Thursday, May 8, 2014

What Do You Cling To?

I veer away from politics. It is my self-imposed third rail. Personal growth, self-empowerment, and becoming self-aware can get lost in the body politic because of its divisiveness, inflexible structure, and suspicious nature. But as I fought to go back to sleep at 3:30 this morning, President Obama’s infamous quote during his first campaign played a continuous loop in my head:
“You go into some of these small towns in Pennsylvania, Ohio—like a lot of small towns in the Midwest, the jobs have been gone now for 25 years, and nothing's replaced them. …So it's not surprising then that they get bitter, and they cling to guns or religion, or antipathy toward people who aren't like them, or anti-immigrant sentiment, or, you know, anti-trade sentiment [as] a way to explain their frustrations.”
The ensuing debate will not be discussed here. However, why and what we cling to when we feel broken will. We attract where we are emotionally, and where we are emotionally is the sum of our life experiences. 

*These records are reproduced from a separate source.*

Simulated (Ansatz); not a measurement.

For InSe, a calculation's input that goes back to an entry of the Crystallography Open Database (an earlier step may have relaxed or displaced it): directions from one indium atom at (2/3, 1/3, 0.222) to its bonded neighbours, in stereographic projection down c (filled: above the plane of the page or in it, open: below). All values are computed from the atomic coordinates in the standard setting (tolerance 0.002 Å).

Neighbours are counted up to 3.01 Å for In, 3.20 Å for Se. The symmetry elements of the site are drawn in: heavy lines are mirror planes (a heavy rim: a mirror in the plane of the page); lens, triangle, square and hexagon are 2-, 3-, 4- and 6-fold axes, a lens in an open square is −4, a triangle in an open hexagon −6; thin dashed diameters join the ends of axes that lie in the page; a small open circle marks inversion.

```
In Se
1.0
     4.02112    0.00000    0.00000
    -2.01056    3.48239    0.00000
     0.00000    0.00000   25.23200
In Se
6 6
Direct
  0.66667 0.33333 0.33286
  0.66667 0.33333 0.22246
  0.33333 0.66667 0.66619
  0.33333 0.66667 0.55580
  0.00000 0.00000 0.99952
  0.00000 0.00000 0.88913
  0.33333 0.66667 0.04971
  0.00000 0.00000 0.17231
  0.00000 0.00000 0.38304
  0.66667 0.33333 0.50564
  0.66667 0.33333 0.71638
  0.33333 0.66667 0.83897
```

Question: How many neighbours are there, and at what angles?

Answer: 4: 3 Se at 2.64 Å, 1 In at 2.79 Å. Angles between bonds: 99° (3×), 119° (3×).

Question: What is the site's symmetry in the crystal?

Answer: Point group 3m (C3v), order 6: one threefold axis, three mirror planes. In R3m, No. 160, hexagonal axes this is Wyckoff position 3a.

President Obama’s quote put me in mind of what I clung to during my marriage. While there was love and endearing moments, I held on to the parts of my marriage that were filled with rage, immobilizing and castigating words, and sometimes-violent actions.That became my supreme focus. I held those moments almost dearly to my heart, enveloped them into my very being, and let those moments become the very essence of who I was. Why? It was where I found comfort. Those actions were the actions of my father, the man who terrorized my mother, me, and my two sisters with the unpredictable and raging actions of a drunk. It is no wonder I attracted a mate to replicate some parts of my childhood experience because that was the space where I craved love and healing.
We attract what will heal us. We are not seeking to cause ourselves harm; we are seeking to understand. To re-frame what may be deemed as disastrous into a sublime opportunity is the true nature of our choice if we are open to healing. Our soul desires to grow and thus the repetitive act of re-engaging in what caused us pain in different forms provides us unlimited opportunities to move beyond that pain. The continuous loop will never cease if we fail to heed the opportunity to heal and grow. We will engage in the same types of relationships, compulsive behaviors, and self-sabotaging impulses.
To look deeply at ourselves and have compassion for the other is the only way to move forward. What do I cling to, and how is this an opportunity to become whole? That is the liberating question and catalyst toward the process of healing.  Dire circumstances and binding relationships simply exists to remind us how to return to who we really are—loving, caring, whole, creative, curious, wondrous beings.